In last week's reporting, Security Clearance showed that one request for Palantir by a unit from the 2nd Infantry Division was eventually approved, but because of the bureaucracy involved in buying and fielding the system, it did not reach the soldiers until the end of their tour, so it had little effect in the field before they deployed back to the U.S.
The latest e-mails do seem to show that Army leaders are trying to get Palantir to the 4th BCT as soon as they can, but the more than 3,000 troops in the unit may start deploying home as early as February, just four months away.
Army officials did not respond to questions by Security Clearance for this report.
Security Clearance also reported a list of major Army divisions or elements of divisions that have been blocked or stymied from using the software system in Afghanistan. Those units include the 101st Airborne, 82nd Airborne, and the 3rd and 2nd Infantry divisions, according to sources with knowledge of the request denials and delays.
But Army officials say that some Army units are using the system in the field and that some of the requests were denied for commonsense reasons.
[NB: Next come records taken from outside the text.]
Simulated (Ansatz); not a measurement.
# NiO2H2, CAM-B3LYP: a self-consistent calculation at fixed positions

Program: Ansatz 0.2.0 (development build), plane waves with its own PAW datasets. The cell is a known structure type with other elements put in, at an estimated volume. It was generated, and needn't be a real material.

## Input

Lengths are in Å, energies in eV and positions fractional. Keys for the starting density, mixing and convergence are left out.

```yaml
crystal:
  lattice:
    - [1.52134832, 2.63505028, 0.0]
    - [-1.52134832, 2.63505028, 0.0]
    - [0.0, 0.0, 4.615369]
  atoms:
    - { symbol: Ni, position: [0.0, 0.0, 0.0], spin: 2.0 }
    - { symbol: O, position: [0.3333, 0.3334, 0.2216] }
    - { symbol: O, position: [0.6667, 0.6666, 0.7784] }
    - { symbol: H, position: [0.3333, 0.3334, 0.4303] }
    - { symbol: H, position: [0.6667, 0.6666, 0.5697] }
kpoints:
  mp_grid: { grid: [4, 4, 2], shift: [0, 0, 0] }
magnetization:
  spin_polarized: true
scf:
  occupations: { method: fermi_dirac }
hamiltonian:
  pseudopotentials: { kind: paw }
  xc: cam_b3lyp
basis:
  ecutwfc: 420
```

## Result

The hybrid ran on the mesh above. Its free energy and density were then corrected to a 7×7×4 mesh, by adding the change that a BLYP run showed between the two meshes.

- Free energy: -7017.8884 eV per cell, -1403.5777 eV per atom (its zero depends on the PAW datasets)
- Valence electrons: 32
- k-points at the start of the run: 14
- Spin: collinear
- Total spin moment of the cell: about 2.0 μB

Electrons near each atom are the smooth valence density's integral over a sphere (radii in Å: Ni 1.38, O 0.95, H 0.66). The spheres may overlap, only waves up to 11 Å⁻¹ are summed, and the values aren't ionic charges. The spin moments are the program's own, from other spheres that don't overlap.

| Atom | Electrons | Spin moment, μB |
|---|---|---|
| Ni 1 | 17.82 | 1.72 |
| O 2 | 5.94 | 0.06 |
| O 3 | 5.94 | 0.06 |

"Some units requested Palantir and were rejected because they were replacing a unit that was handing its Palantir system over to them, so if there was seven more months on the contract, it would not be cost effective to buy a new one," Army spokesman Lt. Col. Freddie Mack said last week.
While the Army has said it is using Palantir in the field in limited quantities, it is also testing the system and how it integrates into DCGS. Results from those tests were due last month but have yet to be released.